Author`s name Timothy Bancroft-Hinchey

Remembering the heroes of Sandy Hook

Friday December 14 is a benchmark branded indelibly on the collective conscience of humankind and destiny dictates that it shall remain so for many centuries to come. It was a terrible moment but one whose heroes also provide a shining light: they have shown us all the common values coursing through the veins of Humanity.

Destiny also dictated that twenty innocent children and six adults were to become heroes that day, standing defenceless yet dignified, against an unbalanced young man sporting his mother's automatic weapons on a demented shooting spree for reasons known only to himself, also a victim of his own making but no hero.

The heroes are the twelve boys and eight girls, between six and seven years of age and the six adults who performed acts of extreme bravery to protect the children placed in their care, the heroes are their loved ones, their families who are this Christmas season trying to reach the dawn through the worst nightmare that can befall a parent.
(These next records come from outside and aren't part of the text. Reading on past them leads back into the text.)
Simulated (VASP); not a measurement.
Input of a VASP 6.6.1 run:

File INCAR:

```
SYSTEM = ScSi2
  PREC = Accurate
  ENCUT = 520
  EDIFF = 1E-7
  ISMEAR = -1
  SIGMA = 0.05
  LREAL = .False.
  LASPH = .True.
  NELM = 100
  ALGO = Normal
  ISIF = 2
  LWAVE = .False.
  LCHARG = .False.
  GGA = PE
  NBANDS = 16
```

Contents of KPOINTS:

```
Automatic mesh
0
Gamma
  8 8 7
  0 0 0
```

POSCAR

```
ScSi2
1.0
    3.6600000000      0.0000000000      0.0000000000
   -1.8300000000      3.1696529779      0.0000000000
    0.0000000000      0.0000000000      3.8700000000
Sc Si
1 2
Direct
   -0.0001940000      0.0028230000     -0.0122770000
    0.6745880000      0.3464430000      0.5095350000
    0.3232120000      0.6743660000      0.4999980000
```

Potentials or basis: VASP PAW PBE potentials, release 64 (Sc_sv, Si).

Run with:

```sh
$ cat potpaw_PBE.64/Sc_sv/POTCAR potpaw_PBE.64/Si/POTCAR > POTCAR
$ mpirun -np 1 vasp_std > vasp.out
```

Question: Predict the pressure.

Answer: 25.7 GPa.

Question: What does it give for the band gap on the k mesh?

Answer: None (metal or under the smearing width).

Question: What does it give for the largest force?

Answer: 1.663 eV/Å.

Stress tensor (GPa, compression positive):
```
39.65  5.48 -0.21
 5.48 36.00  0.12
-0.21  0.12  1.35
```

These young people, with their entire lives ahead of them, were denied experiences which were their birthright to live and to enjoy; their families were denied their birthright to be present at birthday parties, graduation ceremonies, weddings, baptisms... and they begin the day after the nightmare with a funeral.

It matters not whether they were Americans or British or Hispanic or Jewish or Moslems or Catholics or Episcopalians, it matters not whether they were brown or pink or white or black. The victims of December 14, individually and collectively, have given humankind a lesson in dignity, just like the early Christians standing up and singing defiantly in the Coliseum when lions and tigers and bears were released against them.

At Sandy Hook, these little warriors and their tutors stood firm, doing the best they could and making the most of their utter defencelessness as some deranged loner with mental health issues, access to automatic weapons and an addiction to computer games crossed the line into insanity. They could not possibly escape but they gave their lives and created a cause.

And the cause they created, unknowingly, is our legacy to continue and to nurture and to try to make sure their flame is kindled not just for a few years, but forever. This legacy is the statement made by the murder and passing on of these 26 victims, namely, and firstly, the birthright of all individuals everywhere to the same conditions: the right to grow up in safety in a caring environment, free from violation of their physical integrity; secondly, the right to an education and to a job and thirdly, to decent housing conditions and easy access to utilities.

This is not a political statement, it is a statement which makes increasing (common) sense from the first of three levels.

Let the lives of these 26 heroes be remembered as a shining beacon above this quest and let humankind network and come together celebrating what we have in common and trying to bridge our differences. Those who rule us may or may not be part of this quest, the lobbies that control them are almost certainly not.

However, the rest of us have to show the courage that was demonstrated by the Heroes of Sandy Hook, standing fast against all odds, like those early Christians against the lions in the Coliseum. The horror of the incident, which cuts across all cultures and societies and values, makes us all brothers and sisters in this quest.

And as brothers and sisters, let us all stand with the families of the Heroes of Sandy Hook this Christmas Season as they are confronted with the unopened presents around the tree, as they are confronted with the empty space at the table and later, as they enter that bedroom and decide what to do with the clothes and the toys, as they work through the funeral service/Mass and the seventh day and so on...the beginning of a vinculum which will last for as long as they live, a dance between the temptation to cross over the line marked by sanity imposed by a moment of insanity and the need to try to get the train back on the rails and slowly, but surely, pass every station along the way and try to find some semblance of closure.

But Sandy Hook really is not about closure, it is about opening: opening a quest for common human values to shine through, at least among the citizens of the world if not among their leaders, nurturing this togetherness and celebrating together our human values. In this, the victims of Sandy Hook are heroes, not only in Connecticut, not only in the USA but also around the world.

Let us all remember that and embrace those who are suffering, from the bottom of our hearts.